“I Don’t Know How You Do It!”

Many of the moms I’ve met since moving to my area in LA have just one child.  When I mention my three, they look straight into my eyes, sometimes shake their head slowly and say, “I don’t know how you do it.”

It mostly makes me feel validated for all that I do, since I often feel invisible and my “work” only gets noticed if I were to drop the ball.  Other times, it makes me feel like confessing, “If you only knew…I’m cracking these days.”  Wait, I did say that aloud, just this week, to my kids’ basketball coaches (dads of young ones) as they laughed about cracking too except I wasn’t laughing.

Summer parenting has been A LOT in a way I don’t have the patience to get into, and this is with the sons in various activities, not lounging around under my roof.  For one, I didn’t know how chauffeuring them around town, on a schedule, which sounds passive enough, would increase my anxiety.  Girl is two years old and ackin’ very two-ish from her middle carseat, demanding all the songs and snacks and no, different song!, and even hugs as I drive because Mom sitting in the driver seat is too far away.

I’d been feeling a nudge to CREATE SPACE for a while now as our lives are packed and when the nudge became a shove after a couple Facebook posts affected me, I removed Facebook from my phone.  The bad outweighed the good for me, for now, and there was no need for my already crammed mind to be filled with acquaintances’ summer travel or my heart affected again by seeing updates from those I was once close to, now like strangers from atrophy.

I’m not sure the point of this post but it has been TOO long since I’ve written more than To Do lists and I need to get back to doing the things that I love.

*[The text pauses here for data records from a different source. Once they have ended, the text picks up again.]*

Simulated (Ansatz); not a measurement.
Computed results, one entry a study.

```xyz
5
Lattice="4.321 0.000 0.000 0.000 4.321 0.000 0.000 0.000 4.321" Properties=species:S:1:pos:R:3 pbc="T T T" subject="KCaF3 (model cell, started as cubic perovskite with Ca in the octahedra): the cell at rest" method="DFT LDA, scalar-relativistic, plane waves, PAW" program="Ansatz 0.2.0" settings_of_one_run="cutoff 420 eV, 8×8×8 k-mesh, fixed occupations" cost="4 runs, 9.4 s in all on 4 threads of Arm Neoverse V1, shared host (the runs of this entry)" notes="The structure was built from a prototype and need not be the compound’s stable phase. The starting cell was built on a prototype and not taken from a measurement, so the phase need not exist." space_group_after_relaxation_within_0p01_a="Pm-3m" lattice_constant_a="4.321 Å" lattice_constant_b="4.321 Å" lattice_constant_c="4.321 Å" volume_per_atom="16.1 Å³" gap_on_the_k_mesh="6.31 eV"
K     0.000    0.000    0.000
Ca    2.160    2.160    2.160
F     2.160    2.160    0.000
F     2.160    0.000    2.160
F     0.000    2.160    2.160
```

I wholly appreciate how the Lord knows what I need in big and small ways.  He sent me an unexpected encouragement through a stranger (a dad) who said he saw me at my boys’ sports camp, marching in, wearing the Girl, motioning quietly to the staff that I’m pulling out the boys to take them to swim.  He told me that he was so impressed that he even texted his wife about me, saying man, you should have seen this mom!  He added that he knows how moms don’t get affirmed enough for all that they do while dads get lionized for just being with their kids in public.  Seems like a small thing but it nearly made me tear up.

God also brought me a new friend I was able to walk and talk with, with a total of zero kids between the two of us, and it was such a gift.  After moving here about a year ago, I joined so many groups, thirsting for connection.  I think I found some support and community but not the deeper, individual connections that might take a while to build (it’s only been a year).  I missed the intimacy and natural chemistry of talking with a few someones who just get me and vice versa.  I miss the handful of close friends I did life with in NYC though yes, I know I pined away for CA while there.

I told the new friend about something enraging that happened to me yesterday and instead of the usual advice to just shake it off, reminders about how blessed I am otherwise, or other directives to please just make it all better by not spending one more second expressing truthfully how it made me feel, she gifted me with, “OF COURSE THIS SHOULD MAKE YOU MAD.  OF COURSE!  YOU’VE BEEN INJURED.”

And again, when I shared with an acquaintance, and he responded by inspecting my hand and remarking, “How bad were your knuckles bleedin’ when you hit her?” (I didn’t hit anyone but his deadpan question just made my morning after a terrible day yesterday).

Here’s to the rest of the summer:  creating space, creating, nature, quiet, nudges and shoves, deep breaths, letting go, and breaking bad cycles.  P.S. Facebook keeps sending me emails to jump back in, even asking me if I’m having trouble logging in.  That’s wrong!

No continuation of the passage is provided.